The Municipal Disaster Risk Reduction Office (MDRRO) of Jose Abad Santos warned that the decomposing carcass poses health risks to the immediate community.

Meanwhile, he said they hope to collect the whale’s bones and preserve them, which comes with a big price tag.

“Based sa quotation sa akoa from the experts, it will cost P3 million to P3.5 million sa pag-recover ng bone and pag-preserve sa iyaha,” Joyce said.

(Based on the quotation from the experts, the recovery of bones and its preservations could run around P3 million to P3.5 million.)

He said they want to preserve the whale and have it displayed in a “low-cost” museum or at their gym. The cost for the construction of the museum is different from what will be spent for the recovery and preservation of the whale bones.

“I am coordinating with DOT (Department of Tourism) kung unsa ilang matabang sa amoa... basi pwede ta magbutang museum diri sa JAS, maski low cost museum lang para makit-an sa future generations,” Joyce said in an interview with SunStar Davao.

(I am coordinating with DOT as to how they can help. We hope to have a museum, even a low-cost one, for the future generations to see the whale.)

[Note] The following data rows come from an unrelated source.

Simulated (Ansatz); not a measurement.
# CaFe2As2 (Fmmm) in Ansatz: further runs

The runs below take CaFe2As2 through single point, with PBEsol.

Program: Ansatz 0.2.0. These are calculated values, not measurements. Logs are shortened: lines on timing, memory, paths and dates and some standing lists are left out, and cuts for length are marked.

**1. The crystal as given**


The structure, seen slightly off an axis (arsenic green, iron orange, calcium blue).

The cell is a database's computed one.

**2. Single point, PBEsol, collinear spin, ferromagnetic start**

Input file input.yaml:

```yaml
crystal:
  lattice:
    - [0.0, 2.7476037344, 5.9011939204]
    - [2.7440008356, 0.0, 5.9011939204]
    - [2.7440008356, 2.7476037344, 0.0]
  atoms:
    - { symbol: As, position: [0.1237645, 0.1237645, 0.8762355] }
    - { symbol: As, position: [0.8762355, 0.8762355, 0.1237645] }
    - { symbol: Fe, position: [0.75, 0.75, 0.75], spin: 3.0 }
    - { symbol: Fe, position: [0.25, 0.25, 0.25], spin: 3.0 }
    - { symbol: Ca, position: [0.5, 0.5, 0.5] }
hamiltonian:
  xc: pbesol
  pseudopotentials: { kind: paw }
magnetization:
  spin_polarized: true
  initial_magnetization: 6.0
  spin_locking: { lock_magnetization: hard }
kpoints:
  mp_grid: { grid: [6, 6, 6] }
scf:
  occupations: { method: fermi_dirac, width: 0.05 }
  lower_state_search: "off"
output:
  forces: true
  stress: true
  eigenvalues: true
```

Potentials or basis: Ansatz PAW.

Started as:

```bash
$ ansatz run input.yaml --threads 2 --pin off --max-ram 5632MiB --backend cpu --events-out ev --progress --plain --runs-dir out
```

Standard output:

Joyce added that if they base it on the Subangan Museum in Mati City, Davao Oriental, the cost of the recovery and collection of sperm whale bones to the construction of the museum could run as high as P10 million, hence, opting for a smaller one for Jose Abad Santos.

This is not the first time a large marine mammal beached along the shores of Jose Abad Santos, a coastal town facing an open sea.

Joyce said the open sea in front of them could be described as a “highway” of a variety of marine life, including large marine life like whales.

Based on the data forwarded by Joyce, they also recorded the beaching of marine mammals in 2013, 2015, and 2016. The team from the Davao Bone Collection Museum, headed by its owner Daryl Blatchley, also assisted the municipality in deboning the whale.